SY23 head chef Nathan Davies said the inclusion of Y Sgwar, the outside, wine and tapas section of their business, in the Good Food Guide is a “pat on the back” for the team.
“The Good Food Guide is one of the best in the UK, it’s probably the most read, the most direct to our customers really,” Nathan said.
“It’s the perfect market for what we want downstairs especially. In my experience in the past, the Good Food Guide does hit the market right where we want it to. They seem to write more for the general public.
“Michelin is amazing but it’s a select few people who would read it and travel for it.
“It’s a little bit of a pat on the back for the guys outside, who are working so hard, it’s accreditation for them. We were lucky to pick up the Michelin Star in the restaurant, but this shows that they’re also working just as hard.
“They’re really chuffed. I’m not there everyday cooking, so we have other people there taking care of stuff. Even though they have a hand from SY23, it’s them that have achieved this. It’s quite special.”
This comes after SY23 was awarded their first Michelin Star in February this year, as well as the Michelin Guide Opening of the Year award.
Earlier this year Nathan took part in the BBC cooking show Great British Menu for the second time, beating 32 of the United Kingdom’s best chefs and securing a place on the menu at a banquet celebrating 100 years of the BBC.
But Nathan said there is still an “exciting year ahead” for the business, as they prepare to publish a cook book later this year.
“At the moment we’re just writing it, we’re finishing it off. We’re hoping for it to be out later this year.

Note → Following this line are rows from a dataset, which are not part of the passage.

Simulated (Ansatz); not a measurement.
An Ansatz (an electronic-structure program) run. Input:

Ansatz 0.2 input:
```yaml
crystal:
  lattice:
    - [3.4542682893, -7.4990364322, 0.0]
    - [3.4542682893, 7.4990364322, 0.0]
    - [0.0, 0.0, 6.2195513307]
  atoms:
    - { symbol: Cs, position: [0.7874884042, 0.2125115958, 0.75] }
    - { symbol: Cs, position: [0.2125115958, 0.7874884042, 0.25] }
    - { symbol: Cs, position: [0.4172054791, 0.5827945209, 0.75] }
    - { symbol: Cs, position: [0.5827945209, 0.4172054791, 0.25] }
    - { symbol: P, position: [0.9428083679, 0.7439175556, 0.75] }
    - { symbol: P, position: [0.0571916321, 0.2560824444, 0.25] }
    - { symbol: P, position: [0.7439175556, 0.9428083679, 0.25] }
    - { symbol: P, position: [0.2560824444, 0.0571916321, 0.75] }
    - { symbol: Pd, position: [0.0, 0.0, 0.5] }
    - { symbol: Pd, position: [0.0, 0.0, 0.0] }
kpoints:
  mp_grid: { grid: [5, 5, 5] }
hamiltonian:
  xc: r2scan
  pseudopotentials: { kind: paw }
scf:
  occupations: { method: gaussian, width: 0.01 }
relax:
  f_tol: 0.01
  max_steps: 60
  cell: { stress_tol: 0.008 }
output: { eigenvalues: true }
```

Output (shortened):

“It’s going to be a nice chilled cooking guide for cooking out in the wild. So not so much restaurant cooking, but more cooking on beaches, that sort of thing.
“It seems a million and one things are going on at the moment, like we’re doing something new every week.
“The big thing is continuing to focus on the restaurant, The Courtyard and Y Sgwâr. The Courtyard has taken up a lot of our effort recently, just to build it because it opened recently. That’s getting busier and busier, which is really brilliant.
“It’s been mental, but it’s an exciting year ahead.”
Nathan added: “We’ve been really over the moon with how everything has transformed. We were busy anyway because of the television things we were doing on the BBC. Then this year we did better on Great British Menu, we had the Michelin Star and best restaurant award, it all came together.
“On the back of that, we’ve had peak interest in SY23 and people travelling from all over the UK. They’re eating with us, but staying in local B&Bs, guest houses, hotels, Airbnbs. Because we’re so far away from everything, they’re travelling for a few days and making a holiday out of it. I think it’s also brought people to Aberystwyth who wouldn’t have come here otherwise.”